Hi list, hi Jonathan,
I think I'm getting closer to my dspam 3.6 learning problems. Because I'm
still having problems with dspam 3.6 not learning (it doesn't detect a single
spam), I wrote some scripts that compiles and installs various dspam versions
into various subdirs (running as a unprivileged user, not root) and then
trains it (like train.pl) and outputs dspam_stats at the end.

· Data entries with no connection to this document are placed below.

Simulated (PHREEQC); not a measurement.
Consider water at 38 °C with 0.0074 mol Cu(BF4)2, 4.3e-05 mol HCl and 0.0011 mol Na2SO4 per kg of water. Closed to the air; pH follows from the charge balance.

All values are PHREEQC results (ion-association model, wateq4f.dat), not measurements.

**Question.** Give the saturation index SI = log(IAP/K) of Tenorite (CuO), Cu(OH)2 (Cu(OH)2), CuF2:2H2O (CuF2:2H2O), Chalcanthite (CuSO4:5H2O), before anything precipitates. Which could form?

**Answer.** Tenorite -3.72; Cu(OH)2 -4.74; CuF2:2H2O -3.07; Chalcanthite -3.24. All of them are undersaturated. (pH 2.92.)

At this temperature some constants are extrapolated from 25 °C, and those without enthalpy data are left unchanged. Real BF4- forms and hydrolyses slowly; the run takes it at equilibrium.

All tests were run on the same system (Gentoo Linux on my notebook) and the
data dirs (/var/dspam normally) were wiped before each test. Configure
parameters are also the same always:
--prefix=/private/dir/for/every/test
--with-dspam-home=/private/ramdisk/dir/for/every/test
--with-dspam-mode=755
--with-dspam-owner=andy
--with-dspam-group=users
--with-storage-driver, --with-db-includes and --with-db-libs differ from test
to test
dspam.conf original settings were used, except that I turned off notifications
and added the user I'm running the tests as to the list of trusted users.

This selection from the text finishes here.